This case shines light on the importance of fully understanding the terms of an interim Order before consenting to same.
The parties have one child together who was 4 years at the time of the court proceedings. The parties never lived together, and the child had lived with the mother since birth. Following the parties’ separation, disputes regarding access arrangements arose. The father eventually brought an emergency motion seeking access, and the court ordered that the father have parenting time with the child twice a week for two hours each.
The parties’ matter then proceeded to a Motion, whereby a temporary Consent Order was made with almost all terms relating to custody and access being consented to by the parties. The court noted that the terms of the Order were detailed and thoughtful and that both parties had the benefit of legal counsel when the terms were negotiated and agreed to.
Since the Order, the father sought to vary same based on the following challenges:
- Lateness: The mother, by her own admission, has repeatedly been late to drop off the child.

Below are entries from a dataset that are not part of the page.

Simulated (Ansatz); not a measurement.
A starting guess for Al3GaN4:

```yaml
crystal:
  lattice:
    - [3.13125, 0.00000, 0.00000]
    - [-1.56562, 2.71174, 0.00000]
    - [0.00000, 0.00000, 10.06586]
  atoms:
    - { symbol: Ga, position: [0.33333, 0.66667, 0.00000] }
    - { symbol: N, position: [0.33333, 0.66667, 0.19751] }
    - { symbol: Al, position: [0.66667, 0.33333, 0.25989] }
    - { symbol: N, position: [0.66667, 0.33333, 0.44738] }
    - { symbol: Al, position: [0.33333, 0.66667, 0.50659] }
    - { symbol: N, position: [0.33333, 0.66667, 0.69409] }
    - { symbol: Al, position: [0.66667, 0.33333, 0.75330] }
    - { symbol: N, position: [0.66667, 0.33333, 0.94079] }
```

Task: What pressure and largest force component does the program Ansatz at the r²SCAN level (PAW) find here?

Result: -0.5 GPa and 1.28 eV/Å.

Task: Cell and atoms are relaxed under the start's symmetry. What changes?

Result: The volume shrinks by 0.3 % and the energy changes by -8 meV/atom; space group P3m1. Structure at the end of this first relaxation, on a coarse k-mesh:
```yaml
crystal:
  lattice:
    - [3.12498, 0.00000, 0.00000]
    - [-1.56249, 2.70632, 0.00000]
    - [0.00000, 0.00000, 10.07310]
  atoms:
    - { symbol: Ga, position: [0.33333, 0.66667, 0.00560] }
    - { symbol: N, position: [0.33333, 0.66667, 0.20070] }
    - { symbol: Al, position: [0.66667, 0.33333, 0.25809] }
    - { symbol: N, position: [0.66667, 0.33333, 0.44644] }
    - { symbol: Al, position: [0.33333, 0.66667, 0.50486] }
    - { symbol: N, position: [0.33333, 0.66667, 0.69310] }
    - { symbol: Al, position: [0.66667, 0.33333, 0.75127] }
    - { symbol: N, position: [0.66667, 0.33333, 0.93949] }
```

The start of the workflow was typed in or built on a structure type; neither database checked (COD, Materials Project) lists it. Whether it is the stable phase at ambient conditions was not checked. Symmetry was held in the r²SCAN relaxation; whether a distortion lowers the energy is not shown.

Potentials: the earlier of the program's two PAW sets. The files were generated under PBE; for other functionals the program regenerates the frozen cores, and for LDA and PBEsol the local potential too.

- Conflict: There has been some conflict at access exchanges. The father stated in his Affidavit that there have been arguments and swearing in front of the child.
- Pick-Up and Drop-Off: There has been a lack of consistency in terms of who is dropping off the child. Sometimes it is the mother and at other times it is the maternal grandfather or the mother's partner.
- Police: There has been police involvement. The father stated that the mother repeatedly involves the police without any basis.
- Access cancellations: The father says the mother cancels access. When access has not taken place there has been conflict about whether there should be "make up time" and if so when that should be.
Should the interim Consent Order be varied?
The court noted that the law makes clear that there is a significant difference between applying to vary an interim Order versus a final Order. In general, an interim Order is intended to continue until trial and are most commonly varied only in "compelling" or "exceptional" circumstances. The court further noted that interim Orders are 'meant to provide a reasonably acceptable solution on an expeditious basis for a problem that will get a full airing at trial,' and as such, requests to change them should be rare.
In applying the law to the case, the court found that there was insufficient evidence to establish that there has been a material change of circumstances since the making of the interim Consent Order. In doing same, the court noted that the father had indicated that issues of lateness, conflict, and police involvement already existed prior to the Order being made. The court further noted that even if there was a material change in circumstances, it would not justify changing the interim Consent Order given that 1) the circumstances are neither compelling or exceptional, 2) changes to the access schedule would be a substantial departure from the status quo that the child has always known, and 3) that the mother was not responsible for all of the conflict cited by the father.
This case reminds us of the importance of consenting to an interim Order. The threshold to justify changing the terms of the Order is high and will not be met without a compelling or exceptional circumstance. Parties should exercise great prudence when consenting to an Order in the first place and seek advice from their legal counsel regarding any issues that may arise in the future.